1. After prayer, humility is the best weapon in our struggle against temptation.
God wishes us to realise that we are incapable of a single good thought or action without His assistance. Not that we are sufficient of ourselves to think anything, as from ourselves, but our sufficiency is from God. (2 Cor. 3:5) God resists the proud, but gives grace to the humble. (James 4:6; 1 Peter 5:5) We cannot conquer temptation without the grace of God, and God only gives His grace to the humble. He allows us to be troubled by temptation in order to humble us, and if He perceives that we are still proud He allows us to fall by denying us His grace. Many of our falls, especially sins of impurity, are the result of pride.
Let us be humble, therefore, and recognise our own nothingness. At the same time, let us have complete confidence in God. I can do all things in Him who strengthens me. (Phil. 4:13) We must be humble not only in the sight of God, but also in the presence of men. What hast thou that thou hast not received? And if thou hast received, why dost thou boast as if thou hadst not received it? (1 Cor. 3:5) Pride and ambition are links in a chain which secures us in the bondage of sin.
2. The third method is to avoid the occasions of sin. Anyone who places himself without grave reasons in the proximate occasion of sin is certain to fall. He who loves danger, the Holy Spirit warns us, will perish in it. (Ecclus. 3:27) It is useless for a man to pray when he is exposing himself needlessly and voluntarily to the danger of sinning. He cannot expect God to hear his prayers, for this is presumption, not confidence in God.

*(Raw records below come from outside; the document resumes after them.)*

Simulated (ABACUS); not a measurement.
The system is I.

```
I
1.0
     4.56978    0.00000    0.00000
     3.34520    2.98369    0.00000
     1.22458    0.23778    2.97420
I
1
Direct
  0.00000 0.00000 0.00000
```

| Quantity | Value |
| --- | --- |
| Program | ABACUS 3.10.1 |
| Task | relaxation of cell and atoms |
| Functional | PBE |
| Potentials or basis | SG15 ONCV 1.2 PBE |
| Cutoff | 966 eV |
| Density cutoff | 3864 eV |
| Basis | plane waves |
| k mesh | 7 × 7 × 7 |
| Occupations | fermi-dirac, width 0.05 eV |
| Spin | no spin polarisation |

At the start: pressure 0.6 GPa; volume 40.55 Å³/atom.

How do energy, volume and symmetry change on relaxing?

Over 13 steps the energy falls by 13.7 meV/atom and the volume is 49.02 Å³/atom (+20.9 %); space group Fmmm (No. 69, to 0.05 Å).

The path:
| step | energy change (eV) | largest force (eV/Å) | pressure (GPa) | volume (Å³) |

On the other hand a man may be obliged to expose himself to the risk of temptation in the course of his job or for some other strong reason. In this case, he can be sure of God's assistance, but he should fortify himself by fervent prayer and by taking all the precautions necessary to minimise the danger. Where temptations against holy purity are involved, it is especially necessary to avoid even the slightest occasion of sin when that is possible. As St. Francis de Sales was accustomed to say, there are certain battles which can only be won by soldiers who are prepared to retreat.
3. Very often it is impossible to flee from temptation, and there is no alternative but to face up to it.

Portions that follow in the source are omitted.